When we stride down the aisles at our local grocer, shelves are full of products vying for our attention. To make their way into our shopping carts, some tout their superior performance on their packaging, and some even try to back their claims up with some magical ingredient. Yet when the rubber meets the road, few of us expect a laundry detergent empowered by such a magical compound to truly get rid of all traces of stains from holiday cooking.
While the stakes may be high if our favorite pair of trousers is involved, they are surely higher when picking a security solution. In cybersecurity, most offerings tout some level of AI. Sometimes it’s qualified further, such as an especially “deep” AI or a comfortingly “autonomous” one (which may or may not take care of your laundry, too).

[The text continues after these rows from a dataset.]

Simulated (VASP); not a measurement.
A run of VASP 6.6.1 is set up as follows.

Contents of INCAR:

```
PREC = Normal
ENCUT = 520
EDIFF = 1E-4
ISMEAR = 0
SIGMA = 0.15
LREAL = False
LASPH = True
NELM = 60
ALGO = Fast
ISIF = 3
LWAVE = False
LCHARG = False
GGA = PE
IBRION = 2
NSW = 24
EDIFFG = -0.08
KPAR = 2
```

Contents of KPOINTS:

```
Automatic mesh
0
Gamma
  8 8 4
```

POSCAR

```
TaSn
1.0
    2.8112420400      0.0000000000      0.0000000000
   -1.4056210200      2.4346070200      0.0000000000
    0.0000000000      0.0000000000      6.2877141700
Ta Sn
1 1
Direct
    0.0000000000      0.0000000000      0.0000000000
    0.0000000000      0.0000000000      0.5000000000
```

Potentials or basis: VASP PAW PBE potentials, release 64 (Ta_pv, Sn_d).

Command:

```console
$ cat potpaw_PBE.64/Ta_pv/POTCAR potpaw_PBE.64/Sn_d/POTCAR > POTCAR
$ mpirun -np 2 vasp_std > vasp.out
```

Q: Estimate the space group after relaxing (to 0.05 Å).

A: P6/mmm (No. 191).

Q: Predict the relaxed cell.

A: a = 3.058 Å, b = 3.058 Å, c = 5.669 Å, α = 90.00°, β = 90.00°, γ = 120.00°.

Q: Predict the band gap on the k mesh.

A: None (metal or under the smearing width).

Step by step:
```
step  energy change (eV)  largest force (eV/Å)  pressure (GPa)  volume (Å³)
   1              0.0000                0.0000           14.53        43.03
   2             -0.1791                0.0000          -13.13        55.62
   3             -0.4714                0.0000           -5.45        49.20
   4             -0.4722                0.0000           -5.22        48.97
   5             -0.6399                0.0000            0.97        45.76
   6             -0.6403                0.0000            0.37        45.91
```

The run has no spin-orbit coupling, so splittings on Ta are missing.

What all the extra adjectives try to cover up is that AI is now the bread and butter of the security industry. And like with bread, we have a pretty good idea what’s in it. In other words, at this point I would expect that the vast majority of security solutions have adopted AI. Why wouldn’t they? It is easy to get started, and one can get to results quickly. But like with bread, both the quality of the ingredients and recipe for the process of making it determine the outcome.
Why is there so much interest in doing more with AI in the security industry? We are all still jaded from the signature days. Back then, signatures got deployed, signatures started to miss new threats, humans wrote new signatures, and the cycle would restart on the next day. This is obviously a losing proposition -- not only is this approach purely reactive, its speed is indeed limited by human response time. This is specifically where AI has promise, detecting threats that have not even been conceived yet, without updates.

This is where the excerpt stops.